Happy Teacher Appreciation Week?
(Notice the question mark, friends. It is very intentionally placed.)
If I could, I would personally appreciate the sh*t out of each and every one of you!
In years past, I have noted that this WEEK LONG EXTRAVAGANZA often goes unnoticed in many schools. Seriously, non-teachers, at least show some appreciation on one day, a morning, or an afternoon maybe…something!
Now I get to spend my time in a lot of different schools, I get to see the full spectrum of celebration. From schools that throw full blown luncheons complete with bottles of water, macaroni salad that does not resemble a soup thanks to a generous portion of mayonnaise, and cookies (the soft ones!)
to schools who not only have lost their manners, but have managed to become all out abusive.
I googled “teacher appreciate week” and half expected the screen to say, “Are you serious? Um, zero matches, sucker.” Instead, I found these:
* A chance to win $5000 – cha ching! – sponsored by Febreze. (Can they smell my classroom from their corporate head quarters?)
* A chance to win a gift card for the food of our people (a.k.a. coffee) from Starbucks. I think the $30 may get you two and half drinks with names that last longer than teacher appreciation week.
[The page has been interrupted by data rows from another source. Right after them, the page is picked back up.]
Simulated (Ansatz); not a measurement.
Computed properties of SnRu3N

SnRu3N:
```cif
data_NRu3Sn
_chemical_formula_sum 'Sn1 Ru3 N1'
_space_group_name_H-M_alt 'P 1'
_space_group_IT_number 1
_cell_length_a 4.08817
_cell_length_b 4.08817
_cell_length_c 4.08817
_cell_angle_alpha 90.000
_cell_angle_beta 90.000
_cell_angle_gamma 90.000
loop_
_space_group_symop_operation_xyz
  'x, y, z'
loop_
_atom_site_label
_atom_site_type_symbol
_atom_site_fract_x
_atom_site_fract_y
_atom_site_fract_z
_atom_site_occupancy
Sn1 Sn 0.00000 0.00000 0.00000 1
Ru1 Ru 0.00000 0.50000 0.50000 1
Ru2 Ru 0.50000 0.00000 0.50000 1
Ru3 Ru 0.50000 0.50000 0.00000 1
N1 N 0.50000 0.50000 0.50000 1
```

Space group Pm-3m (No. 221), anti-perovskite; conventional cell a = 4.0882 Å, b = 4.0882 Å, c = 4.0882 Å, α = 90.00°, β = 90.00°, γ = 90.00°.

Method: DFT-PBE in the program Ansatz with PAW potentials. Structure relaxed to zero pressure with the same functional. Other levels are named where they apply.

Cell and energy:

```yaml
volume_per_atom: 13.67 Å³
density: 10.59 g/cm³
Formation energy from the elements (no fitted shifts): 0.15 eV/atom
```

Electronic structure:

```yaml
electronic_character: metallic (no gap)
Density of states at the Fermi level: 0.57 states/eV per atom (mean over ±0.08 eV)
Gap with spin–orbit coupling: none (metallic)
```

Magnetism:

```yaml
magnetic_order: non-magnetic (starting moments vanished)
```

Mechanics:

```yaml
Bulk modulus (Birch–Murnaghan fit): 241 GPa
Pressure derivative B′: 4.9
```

* A discount for you to buy more stuff for your classroom because, contrary to popular belief, we are not all lazy SOBs.
* A discount for Mecca (a.k.a. The Container Store) so you can organize until you are grinning from ear to ear.
And if you’re still feeling unappreciated this week, if you’re one of those teachers who received a rape whistle, a chance at a ream of paper or a glance in the hallway….here’s a little something to lift your spirits.
I appreciate you. For what it’s worth.